Margaret WARD

 

Margaret Ward, 18, disappeared on November 13, 1973, after visiting a Brisbane solicitor's office about a summons she had received while working in a massage parlour at Chermside, Brisbane, QLD. She was last seen with a known criminal and a woman who ran the massage parlour.

Police said they believed she knew and talked too much and referred to a series of domino effects after a firebombing at the Whiskey Au Go Go nightclub in Fortitude Valley in March 1973 that had killed 15 people.

(Fox, Kylie / Wykes, Ruth: Invisble Women. Powerful and Disturbing Stores of Murdered Sex Workers, Echo Publishing: 2016)

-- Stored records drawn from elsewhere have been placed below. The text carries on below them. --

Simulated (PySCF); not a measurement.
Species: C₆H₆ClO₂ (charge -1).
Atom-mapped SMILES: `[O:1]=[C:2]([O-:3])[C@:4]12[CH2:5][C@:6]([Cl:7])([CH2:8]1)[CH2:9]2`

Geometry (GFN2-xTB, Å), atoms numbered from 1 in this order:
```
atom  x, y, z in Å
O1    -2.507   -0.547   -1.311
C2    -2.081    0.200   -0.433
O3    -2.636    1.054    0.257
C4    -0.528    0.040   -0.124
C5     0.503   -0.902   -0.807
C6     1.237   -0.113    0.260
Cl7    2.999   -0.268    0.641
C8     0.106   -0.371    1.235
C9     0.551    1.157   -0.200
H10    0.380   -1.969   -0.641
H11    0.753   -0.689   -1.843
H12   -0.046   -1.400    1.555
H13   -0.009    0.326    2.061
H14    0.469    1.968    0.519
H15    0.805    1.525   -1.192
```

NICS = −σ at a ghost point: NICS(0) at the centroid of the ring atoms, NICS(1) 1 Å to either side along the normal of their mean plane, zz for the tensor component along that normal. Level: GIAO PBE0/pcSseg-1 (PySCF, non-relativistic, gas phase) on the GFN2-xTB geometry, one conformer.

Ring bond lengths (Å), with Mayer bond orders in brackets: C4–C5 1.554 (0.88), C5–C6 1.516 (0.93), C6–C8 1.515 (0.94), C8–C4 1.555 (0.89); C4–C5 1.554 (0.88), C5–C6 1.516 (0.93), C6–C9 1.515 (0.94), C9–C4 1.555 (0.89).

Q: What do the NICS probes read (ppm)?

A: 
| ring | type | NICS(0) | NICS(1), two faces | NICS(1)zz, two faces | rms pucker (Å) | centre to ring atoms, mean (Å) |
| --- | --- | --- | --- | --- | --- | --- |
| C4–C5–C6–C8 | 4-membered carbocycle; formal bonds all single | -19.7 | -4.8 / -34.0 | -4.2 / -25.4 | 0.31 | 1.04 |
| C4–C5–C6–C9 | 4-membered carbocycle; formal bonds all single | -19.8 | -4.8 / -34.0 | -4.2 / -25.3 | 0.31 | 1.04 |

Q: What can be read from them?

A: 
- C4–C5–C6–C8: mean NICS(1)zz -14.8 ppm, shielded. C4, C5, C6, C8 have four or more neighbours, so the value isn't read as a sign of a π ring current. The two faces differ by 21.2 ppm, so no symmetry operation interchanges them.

McCulkin cold case investigation could 'rewrite Queensland history', investigative reporter says

ABC Radio Brisbane

By Matt Eaton

Posted 

A police breakthrough on a 40-year-old triple murder cold case has been described as "astonishing", with the potential to rewrite Queensland history.

Barbara McCulkin, 34, and her daughters Leanne, 11, and Vicki, 13, disappeared from their home in the inner-Brisbane suburb of Highgate Hill on the night of January 16, 1974.

They have not been heard from since, their bodies were never found, and police believe they were murdered.

Yesterday, Queensland homicide detectives raided two properties near Warwick, south-west of Brisbane, and say they have found significant new evidence in relation to the murders.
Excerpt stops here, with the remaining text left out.